Open egonw opened 7 years ago

egonw commented 7 years ago

For example, for the journals this would be nice, as many of them are in Wikidata already (thanks to projects like Wikicite)? To get an idea what is in there, check out @fnielsen's https://github.com/fnielsen/scholia ...

image

Source: https://tools.wmflabs.org/scholia/venue/Q180445

lambdamusic commented 7 years ago

Hi Egon, most definitely! We're just about to release some initial mappings, we'll keep you posted about that.

egonw commented 6 years ago

hi @lambdamusic, I was just talking to @SamWinthrop about this... we have some ideas in mind. The first step would be to get a Wikidata Property so that Wikidata can link to your graphs... a formatter URL (for webpage and for RDF) would be useful...

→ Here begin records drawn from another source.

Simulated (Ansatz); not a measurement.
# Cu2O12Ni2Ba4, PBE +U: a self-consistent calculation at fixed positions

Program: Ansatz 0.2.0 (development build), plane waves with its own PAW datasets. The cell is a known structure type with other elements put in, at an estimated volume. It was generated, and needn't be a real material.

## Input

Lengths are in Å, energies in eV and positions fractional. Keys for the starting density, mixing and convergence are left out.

lambdamusic commented 6 years ago

hi @egonw just looking at this again. Don't know exactly what you mean by 'formatter URL' but maybe the redirect API could do? http://scigraph.springernature.com/explorer/api/#redirect Essentially you can retrieve the SciGraph URI by passing the journal ISSN eg http://scigraph.springernature.com/api/redirect?issn=2365-631X

pigsonthewing commented 6 years ago

A formatter URL is used in Wikidata to specify the pattern for linking identifiers. for example, instead of storing the full URL of an individuals ORCID iD:

https://orcid.org/0000-0001-5882-6823

we store just the ID value (i.e. the URL slug):

0000-0001-5882-6823

and the formatter URL:

https://orcid.org/$1

By replacing the "$1" in the formatter URL with the stored ID value, we can build the full URL again.

This way, if a site changes its URL structure, we only have to make one change.; and for some sites we can store multiple formatter URLs (or indeed, formatter URLs on third-party sites).

lambdamusic commented 6 years ago

Got ya. Thanks for the explanation.

I suppose then that if you have a DOI (or ISSN, ISBN) in wikidata you can consider it the ID value, which then can be used with this formatter URL:

http://scigraph.springernature.com/api/redirect?doi=$1

Of course for an ISSN you want issn=$1 etc.. as per the docs .

This approach would be resilient also in case SciGraph URIs happen to change in the future.

egonw commented 6 years ago

@lambdamusic, I think what we need is formatters based on the IRIs used for journals and articles... along with the mappings of SciGraph<>ISBN, SciGraph<>ISSN, SciGraph<>DOI, of course... something like:

http://scigraph.springernature.com/things/journals/$1
http://scigraph.springernature.com/things/articles/$1
lambdamusic commented 6 years ago

@egonw I don't have enough context for judging whether one approach is more suited than the other. Surely though, what you are suggesting is more laborious than using redirect URIs, and probably more fragile too (for the reason I mentioned above).

Anyways, here's some more info:

Hope this helps!

egonw commented 6 years ago

Well, that is why I was wondering if the SciGraph IDs were stable and public... if they are not, then ISSN/DOI is what is left, but then we don't need a Wikidata predicate...

For the semantic web layer, do you have owl:sameAs relations between the Scigraph ID-based IRIs and an IRI based on the DOI or ISSN? Otherwise, there would not be a semantic link possible from the Wikidata side... and we'd rely on SciGraph to make links to Wikidata (which is perfectly fine, of course...)

lambdamusic commented 6 years ago

Publications have a property sg:doiLink pointing to crossref DOIs. Eg see http://scigraph.springernature.com/things/articles/e4fe974547d30d62aeabe83de034738d#table

So, not owl:sameAs, although it's trivial to generate it via a rule if that's what you need.

SciGraph URIs are meant to be stable and public. But other than a firm intent to accomplish that, I don't know what else to say!